When lighting controls moved past the simple switch, a gap began to grow between the technology’s promise and practice. Controls promise energy savings, convenience, and tailored lighting effects. But the post-installation reality includes systems that don’t function as intended, controls that have been disabled, and costs that significantly exceed expectations. What’s more, over the last decade, enhanced controls capabilities have increased system complexity, which has served to maintain the gap and (in some cases) widen it.
Most of us have experienced the struggle between what we want (more capabilities) and what we don’t (more complexity). In the dynamic U.S. market, the capabilities/complexity tradeoff remains. But several developments look favorable for improvement. Most of the observations shared in this article relate to projects with discretion or significant influence over the choice of a lighting control system. Whether you’re responsible for electrical engineering and construction or working to a consultant’s specifications, your choices and advice can improve the effectiveness of lighting controls in terms of cost, performance, and reliability.
Upgrade, not replace.
At Pacific Northwest National Laboratory, we have begun to see manufacturers creating scalable systems (Fig. 1) rather than separate control products — each targeted to projects of a different scale (i.e., think room-based vs. networked). In general, a scalable system starts with a common platform and by adding components, such as a gateway, the system can grow in scale to handle an entire building and even a campus of buildings.
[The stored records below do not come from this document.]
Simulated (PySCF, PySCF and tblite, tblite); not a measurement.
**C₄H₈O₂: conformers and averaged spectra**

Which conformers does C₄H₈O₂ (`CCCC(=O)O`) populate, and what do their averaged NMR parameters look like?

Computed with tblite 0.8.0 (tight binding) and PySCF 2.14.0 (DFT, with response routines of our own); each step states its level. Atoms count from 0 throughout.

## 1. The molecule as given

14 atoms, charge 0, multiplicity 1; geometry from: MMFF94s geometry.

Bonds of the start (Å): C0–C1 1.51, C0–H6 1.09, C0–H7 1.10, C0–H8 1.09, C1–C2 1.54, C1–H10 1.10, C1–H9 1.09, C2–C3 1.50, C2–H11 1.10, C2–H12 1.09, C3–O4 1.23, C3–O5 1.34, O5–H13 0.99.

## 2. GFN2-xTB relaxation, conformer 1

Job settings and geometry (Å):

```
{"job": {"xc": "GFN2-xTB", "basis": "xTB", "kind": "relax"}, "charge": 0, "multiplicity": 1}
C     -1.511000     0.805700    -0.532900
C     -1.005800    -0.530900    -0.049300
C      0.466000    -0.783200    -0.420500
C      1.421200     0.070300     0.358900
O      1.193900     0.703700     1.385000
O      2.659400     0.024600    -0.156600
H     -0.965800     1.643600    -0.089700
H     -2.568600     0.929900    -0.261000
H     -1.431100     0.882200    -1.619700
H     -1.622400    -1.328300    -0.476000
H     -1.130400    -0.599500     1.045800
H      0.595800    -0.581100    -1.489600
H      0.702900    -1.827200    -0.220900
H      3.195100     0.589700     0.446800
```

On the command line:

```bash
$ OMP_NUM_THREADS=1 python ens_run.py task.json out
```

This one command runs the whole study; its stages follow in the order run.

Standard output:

oth owners and contractors. Controls that satisfy simpler requirements can be upgraded as requirements change without the need to replace the original installation. A scalable system permits rightsizing of the control system at the outset, which reduces the initial cost, complexity, and risk of failure. The knowledge and know-how that went into the first installation should give the installing outfit a leg up in securing the upgrade.
A common platform brings consistent system architecture and terminology to a manufacturer’s products. Designers and installers don’t need to learn as many new arrangements and technical descriptions. Training is more efficient because installers and project managers do not need to master as many separate products and configurations. With familiar terminology as the system grows in scale, communication on the job is less likely to be misunderstood.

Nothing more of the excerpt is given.